As you can see the “training” element in school life is wide and varied – but it is NOT Professional Development.
So let’s look at just what we would be expecting from Professional Development:
“Professional development aims to develop you from both a career and personal perspective.”
As such Professional development is preparing you for the future and for the challenges that lie ahead in your career.
Now let’s be quite honest about this – not everyone wishes to pursue a progressive career in teaching; and that’s absolutely fine. I know of some terrific teachers who have no wish to move up in either responsibility or pay scales (pay scales yes maybe !) and are more than happy to enjoy their teaching career as class based. Career Deputy Heads have made the decision that having got to this stage and viewed what is ahead they do not wish to take the next step…and again that is fine – great Deputy Heads are invaluable to schools and form an amazing support for Headteachers.
However there are members of staff who do wish to pursue career development in teaching and it is my belief that schools should provide this opportunity.
Professional development provision:
As teachers move up the professional developmental ladder there are various stages which seem to naturally occur and would be expected to have been completed. The general progression goes something like this – it’s not intended to be a definitive list merely an indication.
- Class teacher
- Foundation subject coordinator
- Core subject coordinator and member of SLT
- Possible responsibility for planning or assessment and record keeping.
- Assistant head would sit somewhere at this level
- Deputy Headteacher
If we look at this type of progression we can see 2 types of Professional development that exist.
- Professional Development of staff through external courses (this could include DFE courses) and / or advisory visits and intervention
- Professional Development through in school responsibility and experience – in other words gaining experience and guidance in school.
An example of the latter would be membership of the SLT and the experience gained by part of this team and also being party to the scope of the teams responsibilities and decision making.
I started this article by including the Governments document on Professional Development and by commenting that I considered it was wrong in its statements. The document gives 4 statements that it says need to be present for Professional Development to be successful – however it makes the core mistake of confusing the elements and purpose of development with those of instruction and training and fails to identify the roles of each.
Its focus is entirely based on pupil outcome which is not always directly the case – it could be argued that all decisions made at whatever level will ultimately filter down for pupil benefit however to say that it all should have a foundation of robust evidence and expertise does not help when you are contributing to an SLT conversation about financing new toilets! The Professional development here is in the process and thought patterns that guide and prompt the decisions!

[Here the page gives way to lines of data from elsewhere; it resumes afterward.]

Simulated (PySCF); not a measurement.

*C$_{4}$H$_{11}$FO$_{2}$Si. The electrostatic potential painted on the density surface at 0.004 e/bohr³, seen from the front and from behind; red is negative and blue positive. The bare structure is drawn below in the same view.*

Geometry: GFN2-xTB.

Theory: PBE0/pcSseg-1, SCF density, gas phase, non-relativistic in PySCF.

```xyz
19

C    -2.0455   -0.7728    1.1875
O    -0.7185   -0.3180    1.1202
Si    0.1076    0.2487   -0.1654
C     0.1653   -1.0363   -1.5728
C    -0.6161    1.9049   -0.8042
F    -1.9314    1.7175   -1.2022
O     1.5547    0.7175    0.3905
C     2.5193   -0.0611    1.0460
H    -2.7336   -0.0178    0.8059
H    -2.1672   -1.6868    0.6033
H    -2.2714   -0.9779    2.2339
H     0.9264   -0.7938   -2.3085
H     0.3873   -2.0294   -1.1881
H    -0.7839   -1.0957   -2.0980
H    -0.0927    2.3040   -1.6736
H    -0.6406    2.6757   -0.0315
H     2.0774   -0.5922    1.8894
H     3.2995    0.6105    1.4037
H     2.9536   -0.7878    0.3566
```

Professional Development of staff should, in my opinion, be part and parcel of school organisation and offer the opportunity for all staff to progress in their career should they wish to do so. School budgets should positively look ahead and plan for progressive staff development and Headteachers should be open and encouraging to members of staff on this path. (whether falling budgets will have a negative effect on this remains to be seen)
As I have said – Professional development is a combination of factors both internal and external and in many cases it may be that colleagues have to move schools to continue on their chosen path. Staff appointments in these instances are based on previous experience and what the applicant can bring to the school – this occurs at all levels right the way up to Headship. (it used to be an unwritten rule that unless you had 3 years experience as a DH you would not even get a Headship interview!)
Schools, I consider, should see themselves as having a duty to provide Professional Development opportunities for staff – in itself this creates a positive and progressive learning culture in the school where colleagues are valued and encouraged not only for the benefit of the children but also in their own personal ambitions.
The answer therefore to the question posed…”Should your school provide Professional Development for staff?” has got to be a resounding YES. Career progression is not for all but for those colleagues who wish to follow this path it’s an exciting journey and lets face it …we need you!